Most organizations, even
those considered successful, do not reach the true level
of performance of which they are capable. A significant contributor
to this dilemma can be traced to how they measure themselves.
Most measurement systems are based on outdated financial
and management philosophies that do not link all decisions
and actions to the goal of the organization. Unfortunately,
they usually have metrics that only serve to conflict and
confuse.
This often leads not only to negative decisions and behaviors
on the shop floor, but also to the organization making flawed
make/buy and outsourcing decisions, in effect creating the
opposite effect these decisions were intended to produce.
Good metrics tell you how well you are doing, where you
need to improve, and what actions you need to take to be
better.
They measure each local area’s contribution to the
entire system, rather than simply promoting local efficiencies.
They
inform the organization of the financial impact of every
decision made from the board room all the way to the shop
floor, no
matter how small the decision seems to be.

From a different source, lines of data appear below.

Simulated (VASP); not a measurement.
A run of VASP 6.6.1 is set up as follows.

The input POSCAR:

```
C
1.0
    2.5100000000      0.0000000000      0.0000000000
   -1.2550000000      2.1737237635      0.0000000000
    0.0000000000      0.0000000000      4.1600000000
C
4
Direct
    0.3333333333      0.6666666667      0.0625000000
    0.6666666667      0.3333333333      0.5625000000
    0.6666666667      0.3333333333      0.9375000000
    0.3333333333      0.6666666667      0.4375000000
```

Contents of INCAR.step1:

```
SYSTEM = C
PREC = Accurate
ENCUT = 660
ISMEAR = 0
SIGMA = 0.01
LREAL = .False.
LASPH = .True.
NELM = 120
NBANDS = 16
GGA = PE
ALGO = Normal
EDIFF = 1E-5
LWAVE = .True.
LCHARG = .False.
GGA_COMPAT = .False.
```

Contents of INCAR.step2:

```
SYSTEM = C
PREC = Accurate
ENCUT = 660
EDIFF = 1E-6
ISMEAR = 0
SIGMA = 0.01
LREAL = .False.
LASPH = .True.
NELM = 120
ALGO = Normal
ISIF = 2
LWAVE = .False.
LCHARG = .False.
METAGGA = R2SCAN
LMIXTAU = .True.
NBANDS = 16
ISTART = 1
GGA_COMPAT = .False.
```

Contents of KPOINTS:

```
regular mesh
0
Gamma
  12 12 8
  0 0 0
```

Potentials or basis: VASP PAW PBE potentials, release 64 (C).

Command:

Leveraged Management Metrics (LM2) provides a set of cohesive,
synergistic measurements and methodologies that move a system
toward its goal. LM2 enables the organization to judge the
impact of any local decision, including make/buy and outsourcing
decisions. Without LM2, you will never be able to be as profitable
as you can be.
Based on TOC and Throughput Accounting, these philosophies
are fully GAAP compatible and do not require maintaining
separate accounting records. LM2 can be implemented alone,
or in support
of Vector Strategies’ other solutions, such as Critical
Chain, Drum-Buffer-Rope and Supply Chain Management, and incorporates
their performance into the measurement process.